For too long, businesses have been stuck at the surface level of personalization, adding a customer’s name to a marketing message, or reminding them of a product they’ve bought in the past. But while this sort of personalization is certainly better than nothing, a business that limits itself in this way is missing out on a wide range of potential benefits.
Personalization that is geared simply toward selling more, by appearing to be familiar, misses out on opportunities to build meaningful connections by engaging each customer with a unique, end-to-end customer experience. And such engagement should include all customer touchpoints, not just the top of the sales funnel. Research shows consumers are more likely to buy more, more often, from companies that consistently personalize their experiences.
Defining a Truly Personalized Customer Experience
Personalizing the customer experience means treating the customer as a unique and different individual. It means knowing who they are, when possible, every time they interact with your company — in online or offline channels. It’s meeting them wherever they are on their journeys. It means understanding why they’re interacting with your business and predicting the next-best action for serving their needs in real time. It’s answering their questions and knowing what they need or want — even before they ask.
More than that, true personalization will be based in some measure on a kind of feedback loop with the customer: the customer interacts in some way to specify how they want to be served, and then your company acts on that feedback and fashions the customer experience around it. This goes way beyond the simple act of promoting and selling, because the process of interacting with an individual customer blurs the line between the customer-facing functions of sales, marketing, service, and customer care.
But in the quest for true personalization, companies still have a long way to go.
Organizational silos, lack of consolidated data records and analytics capabilities, a culture oriented around product value rather than customer value, and (above all) the misalignment of business functions, incentives, and technologies – all these problems create clunky experiences, during which customers feel as if they’re simply not being listened to.
But there’s a major transformation underway, with digitalization and AI leaping to the rescue, bringing faster and deeper customer insights. And this transformation is supporting an inevitable shift, away from reactive customer service and care, toward proactive customer engagement, as more and more businesses realize how they can intelligently orchestrate individual customer interactions to create customized, appealing customer experiences, from end to end.
Moreover, automation and AI technologies can improve the top and bottom lines at the same time. For example, machine learning algorithms can not only predict a unique customer’s future behavior, such as their likely pattern of spending after a complaint was satisfactorily resolved, but also drive down the cost to serve.
The Personalization End Game – An Impregnable Competitive Advantage
In the final analysis, however, true personalization involves the customer “teaching” you how they want to be served, through some interaction, individual behavior, or choice that you are privy to. And this is knowledge that only you have. Your competitors are not privy to this insight, and cannot gain this insight unless the customer first goes to the trouble of teaching them.

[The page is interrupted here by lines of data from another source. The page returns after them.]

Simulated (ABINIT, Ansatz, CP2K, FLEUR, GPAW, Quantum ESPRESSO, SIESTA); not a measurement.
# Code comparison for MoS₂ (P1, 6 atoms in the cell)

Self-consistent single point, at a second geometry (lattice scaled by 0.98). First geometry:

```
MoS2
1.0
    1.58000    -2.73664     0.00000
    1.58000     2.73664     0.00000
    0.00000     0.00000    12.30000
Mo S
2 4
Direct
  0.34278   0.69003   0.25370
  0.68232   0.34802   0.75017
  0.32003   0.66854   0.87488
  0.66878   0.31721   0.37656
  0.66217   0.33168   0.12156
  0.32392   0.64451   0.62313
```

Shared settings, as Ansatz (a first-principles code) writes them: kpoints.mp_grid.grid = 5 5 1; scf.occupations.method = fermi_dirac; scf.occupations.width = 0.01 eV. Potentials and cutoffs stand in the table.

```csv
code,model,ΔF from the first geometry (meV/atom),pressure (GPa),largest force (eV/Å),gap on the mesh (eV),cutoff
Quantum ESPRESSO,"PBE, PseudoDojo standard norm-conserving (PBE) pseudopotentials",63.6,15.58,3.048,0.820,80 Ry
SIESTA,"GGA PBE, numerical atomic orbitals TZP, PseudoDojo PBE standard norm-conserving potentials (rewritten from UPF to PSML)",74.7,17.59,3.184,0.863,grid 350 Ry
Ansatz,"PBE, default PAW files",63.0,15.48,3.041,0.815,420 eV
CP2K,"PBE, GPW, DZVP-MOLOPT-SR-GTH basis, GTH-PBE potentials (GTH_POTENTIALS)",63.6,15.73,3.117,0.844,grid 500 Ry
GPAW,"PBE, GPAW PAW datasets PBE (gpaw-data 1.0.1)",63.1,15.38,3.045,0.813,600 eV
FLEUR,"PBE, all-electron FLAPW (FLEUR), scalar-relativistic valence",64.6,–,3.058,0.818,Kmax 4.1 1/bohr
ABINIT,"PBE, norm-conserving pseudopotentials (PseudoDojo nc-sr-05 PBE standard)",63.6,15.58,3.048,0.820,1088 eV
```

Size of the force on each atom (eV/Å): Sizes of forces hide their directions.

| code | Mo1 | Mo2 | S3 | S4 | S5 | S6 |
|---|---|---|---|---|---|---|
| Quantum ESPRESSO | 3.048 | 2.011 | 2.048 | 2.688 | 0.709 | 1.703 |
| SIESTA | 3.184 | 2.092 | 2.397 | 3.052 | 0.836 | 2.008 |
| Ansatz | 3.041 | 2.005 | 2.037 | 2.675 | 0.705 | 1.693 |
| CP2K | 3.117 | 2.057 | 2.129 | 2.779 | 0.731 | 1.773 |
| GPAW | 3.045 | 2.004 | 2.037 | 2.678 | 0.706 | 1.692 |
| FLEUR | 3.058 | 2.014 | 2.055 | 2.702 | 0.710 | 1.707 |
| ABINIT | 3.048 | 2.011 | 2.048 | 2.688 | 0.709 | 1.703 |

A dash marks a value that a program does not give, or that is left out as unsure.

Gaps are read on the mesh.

So this sort of personalization – experience personalization – offers a powerful competitive advantage if you use it to create what Martha Rogers and I call a “learning relationship.” Each time a customer interacts with you, you learn from the interaction and apply that learning to your own future behavior with that customer. And your relationship with the customer gets smarter still.
Do you want to keep your customers forever? You can make significant progress toward this goal by personalizing each customer’s entire, end-to-end customer experience.